Issue: 08-11 Date: January, 2009
Quote of the month:
Our greatest glory is not in never falling but in rising every time we fall.
Motivating In Turbulent Times
In today's uncertain economy, the most important job of a manager is to lead, inspire and motivate his or her team. It's no small task to create energy in a chaotic environment. At the same time, though, the greatest leaders in history were created in times of adversity.
The best coaches know how to pull their teams together when they're down a touchdown at the two-minute warning. Battles are won by officers at the front of their units leading the charge. I don't want to take anything away from those who were successful during the most recent boom, but compared to today, that was a walk in the park.
In the next few years, great managers will be those who instill confidence in their associates and partner with them to grow their businesses.

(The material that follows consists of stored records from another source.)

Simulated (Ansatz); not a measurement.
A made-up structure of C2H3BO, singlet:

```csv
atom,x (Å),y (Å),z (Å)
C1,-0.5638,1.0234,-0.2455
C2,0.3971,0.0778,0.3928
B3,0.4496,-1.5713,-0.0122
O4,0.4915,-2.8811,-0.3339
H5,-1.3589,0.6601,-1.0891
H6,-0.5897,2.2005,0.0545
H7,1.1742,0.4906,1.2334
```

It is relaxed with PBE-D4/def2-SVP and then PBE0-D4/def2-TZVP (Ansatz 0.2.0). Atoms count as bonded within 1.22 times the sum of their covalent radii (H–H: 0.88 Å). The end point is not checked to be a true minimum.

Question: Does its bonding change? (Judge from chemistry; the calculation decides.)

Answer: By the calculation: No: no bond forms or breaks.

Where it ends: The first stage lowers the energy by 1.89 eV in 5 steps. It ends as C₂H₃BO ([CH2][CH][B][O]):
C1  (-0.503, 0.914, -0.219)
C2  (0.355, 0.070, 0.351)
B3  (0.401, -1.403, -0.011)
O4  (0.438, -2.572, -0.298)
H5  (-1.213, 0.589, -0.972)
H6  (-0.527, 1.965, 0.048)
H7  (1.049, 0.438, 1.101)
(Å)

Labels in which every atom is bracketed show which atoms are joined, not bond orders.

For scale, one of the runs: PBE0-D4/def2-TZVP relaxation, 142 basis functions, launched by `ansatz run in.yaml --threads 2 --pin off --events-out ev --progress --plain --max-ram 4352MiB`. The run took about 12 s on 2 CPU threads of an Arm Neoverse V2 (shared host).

• Get your head in the game. Don't expect those around you to be battle-ready if they think you've given up. Find some way to start your day positively. Exercise, prayer or inspirational reading can help invigorate your attitude. Eat a healthy breakfast so that you're fueled for the day ahead.
Don't spend your time watching the ticker. Make a to-do list and check off things you've completed so that you feel like you've accomplished something each day.
Make your health a priority. Don't fall victim to stress, depression and burn-out.
• Set reasonable goals. Develop your game plan. You may be able grow your business by taking market share lost by Circuit City or other competitors who've gone out of business. You may be able to move some of the business you've lost in new home construction to retrofitting older homes. Kitchen remodeling and replacement products will help spiff up homes that owners would have sold in better times. New accessories may help old furnishings look fresh.
Establish a sales goal that might be a stretch but that for the most part is attainable. Budget your expenses based on your best projections. You may have to slash expenses to remain profitable.
• Communicate your plan. Ask your team members to help finalize your sales and expense plan. They may find additional opportunities that you've overlooked. The more input they have, the more easily they'll buy into it.
Share financial results and tell your associates how you're doing. Don't spread doom and gloom, but tell it like it is. Remind them that the profits you made in previous years give you a cushion for these leaner ones. Listen to their concerns and ask for their ideas.
• Show staff members you really care. The associates you depend on for your success hear the news. The value of their investments and 401(k) plans has dropped. They're concerned about their jobs, their homes and their families.
• Know each team member's hot button. Find out how to best reward each associate. Some team members may be motivated by money, while others may be motivated by extra time off to coach a little league team. Those with young children may appreciate movie tickets and a little money to pay the sitter. Coffee drinkers would like a Starbucks card while music lovers might prefer an iTunes gift card. Smaller personalized rewards go further than one-size-fits no one prizes.
• Reward small victories. Keep things fun by handing out a prize for the first sale of the day or for the sale with the most items on the ticket. Give a prize to the associate who sells the product that's been in inventory the longest or who sells that one lonely red recliner.
• Make employees feel important. Acknowledge each team member you see in the showroom. Ask about their families or how their favorite team will do this weekend. Give them your time and your attention.
Recognize extra effort by sending a hand written thank you note home. Remember birthdays, anniversaries and other special occasions. Post testimonials associates receive from customers where everyone can see them.
• Create competition. Have contests to help move aging inventory, sell more installations, add more audio gear or include more extended warranties. Divide your associates into teams and have steak and beans contests where the winners are served great meals by the losing team. Include your support and clerical staff members on the team.
• Be a leader. Get out of your office and into the trenches. Be part of the action. Talk to your customers and coach your team members. As General George S. Patton said, "No good decision was ever made in a swivel chair."
The current business climate will separate the best from the rest, the winners from the whiners. Fierce determination will help, but even the toughest general, the best coach, the greatest quarterback can't win alone. Those with the most optimistic, opportunistic teams will be those most able to calm the storm get to the finish line and win.